PyMC - wishart distribution for covariance estimate

Question

I need to model and estimate a variance-covariance matrix from asset class returns so I was looking at the stock returns example given in chapter 6 of https://github.com/CamDavidsonPilon/Probabilistic-Programming-and-Bayesian-Methods-for-Hackers

Here is my simple implementation where I start with a sample using a multivariate normal with a known mean and variance-covariance matrix. I then try to estimate it using a non-informative priror.

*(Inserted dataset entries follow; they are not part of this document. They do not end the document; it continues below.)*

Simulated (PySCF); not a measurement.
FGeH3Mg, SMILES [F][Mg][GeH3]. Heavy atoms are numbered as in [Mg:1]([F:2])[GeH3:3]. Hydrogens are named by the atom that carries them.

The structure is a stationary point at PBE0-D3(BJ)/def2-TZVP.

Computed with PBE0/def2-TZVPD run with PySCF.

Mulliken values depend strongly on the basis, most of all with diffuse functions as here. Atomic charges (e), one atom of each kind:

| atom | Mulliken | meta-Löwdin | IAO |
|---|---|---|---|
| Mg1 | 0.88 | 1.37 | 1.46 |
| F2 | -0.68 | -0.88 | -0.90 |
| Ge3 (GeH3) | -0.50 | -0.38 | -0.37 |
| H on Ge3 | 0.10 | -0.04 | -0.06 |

The estimate is different from the known prior so I'm not sure if my implementation is correct. I'd appreciate if someone can point out what I'm doing wrong ?

import numpy as np
import pandas as pd
import pymc as pm


p=3
mu=[.03,.05,-.02]
cov_matrix= [[.025,0.0075, 0.00175],[0.0075,.007,0.00135],[0.00175,0.00135,.00043]]

n_obs=10000
x=np.random.multivariate_normal(mu,cov_matrix,n_obs)

prior_mu=np.ones(p)

prior_sigma = np.eye(p)


post_mu = pm.Normal("returns",prior_mu,1,size=p)
post_cov_matrix_inv = pm.Wishart("cov_matrix_inv",n_obs,np.linalg.inv(cov_matrix))

obs = pm.MvNormal( "observed returns", post_mu, post_cov_matrix_inv, observed = True, value = x )

model = pm.Model( [obs, post_mu, post_cov_matrix_inv] )
mcmc = pm.MCMC()

mcmc.sample( 5000, 2000, 3 )

mu_samples = mcmc.trace("returns")[:]
mu_samples.mean(axis=0)
cov_inv_samples = mcmc.trace("cov_matrix_inv")[:]
mean_covariance_matrix = np.linalg.inv( cov_inv_samples.mean(axis=0) )

Answer 1

here are some suggestions I'll make that can improve the code + inference:

1. I would pm.Wishart("cov_matrix_inv",n_obs,np.linalg.inv(cov_matrix)) to pm.Wishart("cov_matrix_inv",n_obs,np.eye(3) ) as it is more objective (and with 10000 data points your prior is not going to matter much anyways)

2. mcmc = pm.MCMC() should be mcmc = pm.MCMC(model)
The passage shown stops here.